Did you know that 190 out of 200 nations in the world have either red or blue on their flags? (The wheel in the middle of India’s flag is blue, for example, and the Vatican flag has a red cord hanging from the keys.) Did you know that four of those 190 — Andorra, Chad, Moldova and Romania — have pretty much the same blue-yellow-red tricolour? Or that the stripes of the French flag are not of even width, but are proportioned 30-34-37? It’s an optical illusion: if the red, white and blue are of equal breadth, the flag looks curiously unbalanced.
These are among the facts that you won’t find in Tim Marshall’s Worth Dying For, a vexillological miscellany. I bring them up in no carping spirit. Rather, I’m trying to demonstrate the difficulty faced by authors of this sort of book in an age of Google. You’ve got to assume that your readers have some basic interest in your subject; and also that they are capable of looking things up online. So how do you give them facts that are arresting yet unfamiliar?

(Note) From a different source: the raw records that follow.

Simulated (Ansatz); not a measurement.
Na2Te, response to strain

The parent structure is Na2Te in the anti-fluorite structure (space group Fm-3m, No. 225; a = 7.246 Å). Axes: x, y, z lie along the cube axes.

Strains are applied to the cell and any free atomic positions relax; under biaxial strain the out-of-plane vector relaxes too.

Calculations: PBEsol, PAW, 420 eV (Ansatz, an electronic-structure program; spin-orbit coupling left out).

In a previous book on weird maps, Marshall got the balance spot on. Flags were always going to be a tougher proposition. Lots of people — well, lots of men and boys — get vaguely excited about them. And the kind of people who get vaguely excited about flags tend also to be the kind who remember anecdotes and trivia.
To put it another way, if you’re interested enough in flags to buy a book about them, I doubt whether you’ll be enthralled by Marshall’s lengthy disquisition on ‘Union Jack’ versus ‘Union Flag’. If you really want to know what, say, Mexico’s green-white-red is supposed to symbolise, you don’t need a book: Wikipedia will tell you in seconds.